Maryann suggests that if this sounds incredulous to us the reader -to just google "Amish Puppy Mills" and then we will probably come to the same realization as she- that as horrible as dog fighting is, it is not the only terrible cruelty perpetrated on dogs. And as she notes- that at least dog fighting is done by thugs who you would expect to engage in such barbaric behaviour. But these terrible puppy mills are run by people who claim to be Christian. It really boggles the mind.
She also reminds us to NOT support puppy mills. We do if we buy from pet stores or on the internet. Both entities buy their pets from puppy mills. There are so many needy dogs in shelters- so why would any one buy from a pet store or on the internet? If they want a pure breed, they are often found in shelters or from internet rescue sites.
Maryann wrote about adopting four dogs from humane groups - two of whom were Amish puppy mill survivors. "Mindy, a Lhasa Apso was rescued by an Ohio group who bought her at an Amish auction. She weighed 10 pounds and was abut to deliver 7 puppies, so you can imagine how emaciated she was. Now healthy, she weighs 12 pounds -without carrying 7 puppies. Annie, a Pomeranian, was rescued from Pennsylvania Amish and had such an enormous hernia that the shelter people initially could not tell if she was a male or female. She is so emotionally damaged that even after being safe with us for nearly a year, and being on Prozac for six months, she still will not come to us and hides beside the sofa most of the day."

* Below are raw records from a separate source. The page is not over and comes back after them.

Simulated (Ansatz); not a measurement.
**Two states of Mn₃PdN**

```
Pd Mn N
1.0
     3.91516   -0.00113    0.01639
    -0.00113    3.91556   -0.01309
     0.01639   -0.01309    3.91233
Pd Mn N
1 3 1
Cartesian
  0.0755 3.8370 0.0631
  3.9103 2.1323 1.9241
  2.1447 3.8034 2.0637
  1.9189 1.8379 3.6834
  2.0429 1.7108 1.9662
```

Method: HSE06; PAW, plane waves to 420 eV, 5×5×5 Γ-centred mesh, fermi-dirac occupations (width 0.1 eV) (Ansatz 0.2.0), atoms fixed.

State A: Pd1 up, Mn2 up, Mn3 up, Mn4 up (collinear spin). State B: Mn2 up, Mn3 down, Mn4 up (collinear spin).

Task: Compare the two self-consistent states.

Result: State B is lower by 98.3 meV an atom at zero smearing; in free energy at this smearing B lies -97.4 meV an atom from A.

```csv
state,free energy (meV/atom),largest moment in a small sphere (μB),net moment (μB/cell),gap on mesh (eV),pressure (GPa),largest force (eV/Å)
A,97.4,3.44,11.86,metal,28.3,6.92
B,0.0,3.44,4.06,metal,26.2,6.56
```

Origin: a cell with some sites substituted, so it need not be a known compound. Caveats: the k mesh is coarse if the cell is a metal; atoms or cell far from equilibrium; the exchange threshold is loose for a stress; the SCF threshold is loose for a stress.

So Maryann wisely counsels that we should get over our vendetta with Michael Vick. He spent time in jail for what he did- whereas most puppy millers never see the inside of a jail. I also personally think it is shameful that their crimes are hidden and most people are not even aware as that church group I spoke of. How to get the message across? Sadly I would probably have no success at all in sending this article to Catholic church newspapers and magazines. I recently thought of subscribing to America - the Jesuit publication. I got my first free copy today. After perusing it, I e-mailed them my disappointement. I told them that they were like all the other Catholic publications I have subscribed to in the past. They had nothing about the animals. In my e-mail letter to them I asked if I was wrong to care about God's animal creation? I asked them if they thought that God didn't care about the animals as I did. Of course, I probably will get no answer from them, nor do I expect one.